An ILA Student Experience
Written by John Hinck, 2nd year PhD Student, Leadership Studies
One of the goals of the 2015 ILA Conference in Barcelona was for participants to lead across and beyond borders in both physical and conceptual ways. For me, navigating the conference in a foreign land, extending my knowledge of leadership and values, expanding my academic connections, and building relationships with the greater USD family were incredible outcomes.
The experiences of being in Spain and attending an international conference were challenging and rewarding. Learning the language and rituals of a country along with the dialogue and traditions of the ILA extended my personal borders. The relaxed pace of meals and movement in Barcelona seemed to contrast with the busy, packed schedule of the conference. Moving beyond the boundaries of the conference were incredible sights like the La Sagrada Familia – a monument representing generations of the people and by the people.

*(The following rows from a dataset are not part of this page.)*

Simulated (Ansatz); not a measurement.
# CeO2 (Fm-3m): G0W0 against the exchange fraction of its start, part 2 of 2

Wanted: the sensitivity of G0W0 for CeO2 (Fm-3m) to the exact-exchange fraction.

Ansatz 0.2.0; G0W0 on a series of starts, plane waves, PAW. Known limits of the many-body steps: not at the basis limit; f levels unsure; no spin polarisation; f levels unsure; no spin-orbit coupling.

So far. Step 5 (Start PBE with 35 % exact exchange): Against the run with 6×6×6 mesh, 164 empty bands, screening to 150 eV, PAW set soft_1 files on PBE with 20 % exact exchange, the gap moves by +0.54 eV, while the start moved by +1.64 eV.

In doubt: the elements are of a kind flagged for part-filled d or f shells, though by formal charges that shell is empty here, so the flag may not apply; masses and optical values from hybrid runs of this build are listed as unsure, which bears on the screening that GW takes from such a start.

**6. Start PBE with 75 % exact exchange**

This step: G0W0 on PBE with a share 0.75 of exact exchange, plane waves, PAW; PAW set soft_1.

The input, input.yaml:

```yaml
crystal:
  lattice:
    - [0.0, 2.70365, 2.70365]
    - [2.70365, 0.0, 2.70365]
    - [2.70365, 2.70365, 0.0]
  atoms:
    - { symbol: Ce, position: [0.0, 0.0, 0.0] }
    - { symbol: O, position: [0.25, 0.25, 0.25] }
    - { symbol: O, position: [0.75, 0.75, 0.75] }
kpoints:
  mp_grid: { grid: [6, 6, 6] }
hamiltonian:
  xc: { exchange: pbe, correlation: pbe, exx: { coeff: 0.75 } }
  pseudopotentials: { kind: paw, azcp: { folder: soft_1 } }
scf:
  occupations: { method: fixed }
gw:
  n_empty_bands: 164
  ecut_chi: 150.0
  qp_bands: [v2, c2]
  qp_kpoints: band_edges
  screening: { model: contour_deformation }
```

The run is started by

The four days of presentations and discussions enriched my understanding of the theory and practice of leadership. In general, I exchanged new and emerging ideas about leadership scholarship, development, and education with scholars from US and foreign institutions. In particular, the four sessions on leadership training with values, engaging leadership through values, exploring leadership in doctoral education, and advances in emotionally intelligent leadership (chaired by Dr. Getz) stood out the most. I received worthwhile feedback on my own paper “The Value of People” presented during a roundtable format.
From the beginning to the end of the conference, the networking opportunities seemed never ending. To name only a few – seeing our own undergraduate team led by Tara Edberg; attending the USD book award presentation to Ira Chaleff; participating in the Youth Leadership Networking Dinner; being a part of exclusive discussions with scholarly giants like Ira Chaleff, Georgia Sorenson, and Gill Hickman; and the many impromptu conversations outside the meeting rooms and conference halls – all building on the conference theme.
Perhaps the most rewarding experience was connecting with the greater USD family – fellow students, professors, and alumni. The friendships and laughter over food and walks between hotels and the conference center seemed to extend the USD borders and enrich relationships. The USD family has had a global impact -- the USD reputation is extraordinary among scholars and practitioners! As a student and future alum of USD, I am thankful for the opportunity to experience leading across borders and generations and look forward to ILA 2016 in Atlanta!